Oklahoma City University has completed its first year of a partnership with an organization that helps young women, who are under Oklahoma Department of Human Services supervision due to neglect and abuse, succeed in school and work.
Through the partnership, OCU provides participants of the Deborah Rothe Group Home with tutoring services in math and English, invitations to lectures and concerts, and evaluation and assessment services. The Deborah Rothe Group Home, located within a few blocks of the university campus, is a non-profit housing organization for girls who have been wards of the state for many years. The home was founded in 1970 to provide a safe environment for up to eight girls at a time.
Dianne McDaniel, who retired from the Oklahoma Department of Human Services Child Welfare Division last month after more than 30 years of service, managed the group home. It will now be led by Mahogany Gaines, who earned her psychology degree from OCU.

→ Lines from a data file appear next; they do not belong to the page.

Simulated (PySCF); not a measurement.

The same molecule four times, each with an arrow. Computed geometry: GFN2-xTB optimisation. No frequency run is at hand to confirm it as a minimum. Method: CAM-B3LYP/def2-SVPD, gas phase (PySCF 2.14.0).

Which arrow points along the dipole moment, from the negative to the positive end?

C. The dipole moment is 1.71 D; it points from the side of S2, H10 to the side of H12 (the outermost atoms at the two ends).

“The countless opportunities that were afforded the girls was both valuable in terms of building their self-worth, as well as their ability to formulate a dream of gaining a higher education,” McDaniel said.
The charitable organization teaches basic living skills, communication, conflict resolution, money management, goal setting and social skills while providing an emotionally stable and nurturing environment in which to live.
OCU psychology professor Dennis Jowaisas led the efforts to establish the partnership last year and said the university plans to continue helping the organization.“OCU recognizes the Deborah Rothe Group Home as a neighbor and, as a good neighbor, the Petree College of Arts and Sciences and the Department of Psychology intend to provide experiences that these young women might not otherwise have,” Jowaisas said. “Their needs are especially critical in times of decreased state funding for organizations like this, and we believe that the whole community benefits when these young women can get this kind of assistance.”